Hook
If your team manages Snowflake query logic in GitHub but has to manually paste connector settings into Domo every time something changes, you already know the problem — it doesn't scale and it breaks.
Why It Matters
Domo connectors aren't just a UI concern — their configuration lives in an API-accessible object called a Stream, separate from the Dataset itself. Without understanding that distinction, you can't automate anything. Once you do, you can drive connector configuration from a source-of-truth in GitHub, eliminate manual copy-paste across 17+ fields, and wire connector updates into your existing CI/CD workflows using Python and the domolibrary package.
What You'll Learn
- Understand why a Domo Dataset and a Stream are separate objects — and why that matters for automation
- Inspect live API traffic in Domo to identify the Stream endpoint and its configuration payload
- Use
domolibraryto read and update connector configuration via the Domo API - Design a pattern for pulling config from GitHub and applying it to a Domo connector programmatically
Dataset vs. Stream: The API Distinction That Unlocks Automation
The key conceptual unlock here is that Domo separates what the data looks like from how it gets there. The Dataset object holds schema metadata — column names, types, row counts. The Stream object holds the connector configuration — credentials, query text, schedule, and data provider settings like your Snowflake SQL.

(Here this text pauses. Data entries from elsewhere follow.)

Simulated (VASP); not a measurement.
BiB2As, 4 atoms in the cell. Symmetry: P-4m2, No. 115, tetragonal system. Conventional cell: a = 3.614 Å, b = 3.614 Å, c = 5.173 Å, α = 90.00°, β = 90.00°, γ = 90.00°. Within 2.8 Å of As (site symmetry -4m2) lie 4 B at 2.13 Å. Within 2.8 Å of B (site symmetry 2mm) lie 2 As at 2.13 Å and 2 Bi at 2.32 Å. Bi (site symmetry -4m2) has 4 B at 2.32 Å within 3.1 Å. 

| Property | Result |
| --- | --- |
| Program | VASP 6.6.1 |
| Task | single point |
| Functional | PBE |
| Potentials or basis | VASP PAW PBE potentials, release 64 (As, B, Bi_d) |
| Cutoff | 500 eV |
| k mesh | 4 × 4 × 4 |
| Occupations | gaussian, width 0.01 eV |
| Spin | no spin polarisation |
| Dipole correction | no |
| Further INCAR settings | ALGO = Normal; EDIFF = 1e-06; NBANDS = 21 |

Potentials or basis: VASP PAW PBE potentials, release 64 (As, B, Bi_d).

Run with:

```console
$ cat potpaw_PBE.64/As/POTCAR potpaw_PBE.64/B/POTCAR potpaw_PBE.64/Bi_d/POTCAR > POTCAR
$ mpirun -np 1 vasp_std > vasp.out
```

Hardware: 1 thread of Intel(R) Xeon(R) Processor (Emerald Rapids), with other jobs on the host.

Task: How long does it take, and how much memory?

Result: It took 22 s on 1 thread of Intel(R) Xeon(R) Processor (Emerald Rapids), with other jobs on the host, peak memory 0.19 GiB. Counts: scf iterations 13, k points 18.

Jay demonstrates this by opening browser DevTools on a Domo dataset and monitoring network traffic. A GET request to the dataset endpoint returns schema info and confirms the data provider type (e.g., json, snowflake), but no connector config. The Stream endpoint — discoverable by filtering requests for stream — is where the actual connector payload lives.
With that payload identified, the automation pattern becomes straightforward:
- Read the current Stream configuration via the Domo API
- Fetch the desired configuration (e.g., a SQL query or JSON config block) from a GitHub repo
- Diff and update the Stream payload using
domolibrary
The domolibrary Python package wraps the Domo API and handles auth, making it practical to drop this into a script or GitHub Action. The same approach generalizes beyond Snowflake — any JSON-configured NoCode connector in Domo exposes its settings through the Stream API and can be updated the same way.
This is the foundation for treating Domo connector configuration as code: version it, review it in PRs, and deploy it automatically.